Can Consciousness Be Explained By Science?

NEURO & COGNITIVE SCIENCE

Intro: One of the most notoriously difficult problems in science to crack is, rather ironically, the one that is closest to home. This is the challenge of understanding our own consciousness.

Put simply, understanding our own consciousness involves finding an answer to the apparently intractable question of how the chemical and neurological processes occurring within our bodies lead to the senses of perception and awareness with which we experience the world around us. Up until relatively recently, scientists as a whole were reluctant to engage with the subject of consciousness, preferring to leave it entirely to philosophers. The religions of the world and the ancient Greek philosophers were prepared to address the issue, but the first to consider what has become known as the mind-body problem in a modern philosophical sense was René Descartes in the first half of the seventeenth century. He argued that the mind was not a physical entity and that it was separated from the body, which he described as being like a machine that was controlled by the mind. Cartesian dualism, as this view is called, proved to be enormously influential and was one of the reasons why scientists were reluctant to get involved with the question, because, if the mind is non-physical, then it cannot be studied using empirical methods.

One way of overcoming the problem created by Cartesian dualism is to reject the idea that the mind and body are separate in the first place. This is known as monism and, in one form or another, is largely the position taken by most philosophers of the mind today, together with those scientists who are prepared to engage with the philosophical aspects of the study of consciousness. The way in which philosophers describe the concept of monism is a great deal more complicated and involved than is described here, but it at least provides a philosophical stance by which consciousness can be investigated, even if it does not actually advance that study very much on its own.

The Hard Problem

Over the past few decades, philosophers and scientists have begun to engage with each other more fully than in the past, in the realisation that moving the study of consciousness forward will most likely require input from both sides, and perhaps even an entirely new way of approaching the subject. In part, this involves specifying exactly which questions science is attempting to answer. One of the best-known examples of this has been provided by the Australian philosopher David Chalmers, who distinguishes between what he calls the easy problems and the hard problem of consciousness. The easy problems are those which can be addressed by science as it stands, and concern those processes occurring in the brain and central nervous system which can be detected and measured – or, at least, may well be in the not-too-distant future, as the technology to investigate such mechanisms advances. Examples include how memories are created, stored and retrieved, and how our brains deal with a situation in which we are required to make a decision. In both cases it is possible to monitor what is happening in the brain, but much more difficult to understand how these changes relate to the phenomenon of being conscious.

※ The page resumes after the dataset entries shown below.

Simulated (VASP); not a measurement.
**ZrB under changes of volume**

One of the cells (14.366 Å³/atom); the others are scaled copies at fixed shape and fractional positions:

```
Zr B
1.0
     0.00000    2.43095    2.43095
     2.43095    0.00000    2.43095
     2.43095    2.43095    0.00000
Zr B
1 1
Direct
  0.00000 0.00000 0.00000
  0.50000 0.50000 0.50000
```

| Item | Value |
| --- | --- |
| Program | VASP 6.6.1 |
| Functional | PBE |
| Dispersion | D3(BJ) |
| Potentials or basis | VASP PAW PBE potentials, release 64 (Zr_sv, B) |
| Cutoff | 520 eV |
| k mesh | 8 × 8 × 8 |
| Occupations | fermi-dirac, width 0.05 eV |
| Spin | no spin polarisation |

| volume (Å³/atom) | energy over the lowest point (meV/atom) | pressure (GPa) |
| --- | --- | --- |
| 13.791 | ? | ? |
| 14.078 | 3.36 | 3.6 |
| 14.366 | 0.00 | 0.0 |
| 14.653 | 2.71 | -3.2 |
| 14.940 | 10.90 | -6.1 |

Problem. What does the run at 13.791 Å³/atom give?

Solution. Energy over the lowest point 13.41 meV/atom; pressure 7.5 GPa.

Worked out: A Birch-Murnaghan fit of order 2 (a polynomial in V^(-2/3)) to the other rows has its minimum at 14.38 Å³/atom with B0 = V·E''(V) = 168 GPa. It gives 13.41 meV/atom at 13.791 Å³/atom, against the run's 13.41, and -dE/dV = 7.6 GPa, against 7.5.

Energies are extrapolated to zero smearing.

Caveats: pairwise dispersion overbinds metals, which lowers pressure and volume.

The hard problem is much the same as the mind-body problem, in that it involves explaining how the physical processes of the brain result in consciousness. According to Chalmers, it is distinct from the easy problems because it requires an explanation of a subjective experience that is unique to the individual having that experience. One way of thinking about it was articulated by the American philosopher Thomas Nagel, who posed the question, “What is it like to be a bat?” We have, of course, not the slightest idea of what it would be like – the point being that if were able to work out all the electrochemical processes going on in a bat’s brain, we might get to know a great deal more about bats than we do now. However, we would still have no idea what it is like to experience the world from a bat’s point of view.

Not all philosophers accept that the hard problem exists in the way Chalmers and Nagel suggest – among them Daniel Dennett, who argues that, as neuroscience increases our knowledge of how the brain works, we are gradually getting closer to understanding consciousness, even if there is a long way to go. This has been likened to a computer engineer assembling a computer from its constituent parts, so that once it is put together correctly and switched on, it will become apparent how the internal structure relates to the overall functioning of the computer. Needless to say, we are nowhere near understanding how all the functions of the brain work, but if this analogy proves to be accurate, then at least there is a possibility that we will be able to unravel one of the great mysteries of science at some point in the future.

Alternative Theories

At the University of Wisconsin-Madison, the Italian neuroscientist Giulio Tononi has been working on a theory of what consciousness actually is and how it can be measured. This is called the integrated information theory, which, rather than attempting to understand how the functioning of the brain leads to consciousness, takes the approach of starting with consciousness to identify its properties and, from there, working out what physical mechanisms are necessary to account for those properties. According to Tononi, two of the principal properties needed for a system to be conscious are that it receives information and that it integrates that information together into a unified whole.

Clearly there are more aspects to consciousness, but here we have the beginnings of a way in which it can be quantified and studied. This may ultimately lead to a full or much better understanding of what consciousness is.